I contacted both Friends of the Earth nationally and locally, the National organisation had never heard of Dagnam Park and the local organisation said they were opposed to the proposed location of the solar farm at Dagnam Park but were in favour of the one over in Hornchurch.
Same story with the RSPCA the Essex branch were opposed to the Dagnam park proposal and the National organisation would not comment.
We haven't inherited the earth from our parents, we have borrowed it from our children.
"Not employed by the council either in any capacity, just someone who is interested in the subject and has a modest amount of knowledge on it".
Then how do you know what info was given by officers to senior managers and cabinet members?
After all according to your own statement you never worked at the council!
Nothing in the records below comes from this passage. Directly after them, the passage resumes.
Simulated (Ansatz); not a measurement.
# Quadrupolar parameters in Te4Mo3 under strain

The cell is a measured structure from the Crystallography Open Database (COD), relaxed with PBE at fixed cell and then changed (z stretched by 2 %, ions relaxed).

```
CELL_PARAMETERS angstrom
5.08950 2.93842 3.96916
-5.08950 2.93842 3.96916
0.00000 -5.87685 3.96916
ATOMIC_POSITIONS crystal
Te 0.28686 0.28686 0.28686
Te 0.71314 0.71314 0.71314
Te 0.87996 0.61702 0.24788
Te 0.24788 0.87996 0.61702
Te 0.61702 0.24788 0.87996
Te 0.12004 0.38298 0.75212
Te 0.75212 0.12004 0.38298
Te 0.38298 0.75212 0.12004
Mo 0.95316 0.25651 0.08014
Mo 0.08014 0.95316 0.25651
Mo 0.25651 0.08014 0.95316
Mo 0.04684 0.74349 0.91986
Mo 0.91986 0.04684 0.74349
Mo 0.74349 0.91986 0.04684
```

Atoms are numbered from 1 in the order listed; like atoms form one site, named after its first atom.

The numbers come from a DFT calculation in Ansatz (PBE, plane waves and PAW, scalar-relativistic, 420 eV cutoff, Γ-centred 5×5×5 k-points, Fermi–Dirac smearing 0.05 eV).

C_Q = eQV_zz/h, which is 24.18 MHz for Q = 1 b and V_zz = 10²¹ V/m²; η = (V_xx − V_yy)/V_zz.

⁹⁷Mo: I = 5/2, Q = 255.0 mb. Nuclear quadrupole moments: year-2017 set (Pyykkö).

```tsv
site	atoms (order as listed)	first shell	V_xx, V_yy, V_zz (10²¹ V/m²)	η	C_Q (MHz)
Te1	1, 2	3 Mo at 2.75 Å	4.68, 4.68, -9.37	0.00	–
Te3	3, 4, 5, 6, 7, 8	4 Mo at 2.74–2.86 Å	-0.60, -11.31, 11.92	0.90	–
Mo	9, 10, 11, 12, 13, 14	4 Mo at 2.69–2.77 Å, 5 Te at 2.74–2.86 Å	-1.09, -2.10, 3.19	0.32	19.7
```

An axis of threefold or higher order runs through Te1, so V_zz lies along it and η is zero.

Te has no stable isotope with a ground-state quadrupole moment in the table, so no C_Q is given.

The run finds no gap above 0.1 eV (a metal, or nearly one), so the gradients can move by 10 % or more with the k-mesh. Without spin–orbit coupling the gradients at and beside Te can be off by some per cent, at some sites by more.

Now now Dee me ol' mate that was an attempt at self preservation (in vain as it turns out) at the time. No misinformation or fake news to management or members came from that source. Nor may I add apart from that harmless identity slight of hand was any incorrect info given to this very discussion site.
You're not likely to Michael.
The chief exec Blake-Herbert slashed the salaries of many staff but not his own or any of the laughingly called senior leadership team ie the ones with their big snouts in the trough.
From what I understand many in the town hall are waiting for him to slip up.
One move in the wrong direction and a new chief exec won't be too far away.
The Court of Appeal gave judgment on Thursday 16 November 2017 at 2 p.m. Although the Court of Appeal refused the Friends’ appeal, the judgment is extremely important in that it acknowledges that public parks are held by local authorities on trust for the purpose of public enjoyment and the public are its beneficial owners; as such the public have a statutory right to use the land for recreational purposes and the local authority owner must allow the public free and unrestricted use of it.
Although the Court found that s.145 of the Local Government Act 1972 is not limited by any other statutory provision and gives the local authority the power to exclude the public from public parks notwithstanding the public’s rights, that power must be exercised lawfully and not perversely or to frustrate the purpose of the trust (i.e. the public’s right to use the land for recreational purposes). Crucially, the Court of Appeal raises therefore the prospect that where a local authority uses s.145 to exclude the public from a park, that decision can be challenged by residents asserting that the closure of a park is unlawful because it interferes too much with the public’s right to use the park for recreation.
Also, as the court has found that the Council holds Finsbury Park on trust for the public, this means that any monies raised by the Council from the hire of Finsbury Park must be used only for the purpose of Finsbury Park. The Friends will also be asking Haringey Council to account for all the monies they have raised by the hire of Finsbury Park as they are only allowed to spend the monies on Finsbury itself. The friends are concerned that in fact the Council has been using the monies for its general parks budget.
The Friends of Finsbury Park maintain however that a local authority’s power to exclude the public from a park is limited by the restrictions on space and time as set out in the Public Health Amendment Act 1890, section 44 (closure of a park for no more than 12 days in a year or 6 consecutive days on any one occasion) and the Ministry of Housing and Local Government Provisional Order Confirmation (Greater London Parks and Open Spaces) Act 1967, Article 7 (max of 1/10 of park to be closed).
The Friends have therefore applied for permission to appeal to the Supreme Court and will continue to raise funds to be able to do this including for their potential exposure to the other sides’ costs, the court fees and copying charges; the Friends’ legal team continues to act on a conditional fee (no win no fee) basis.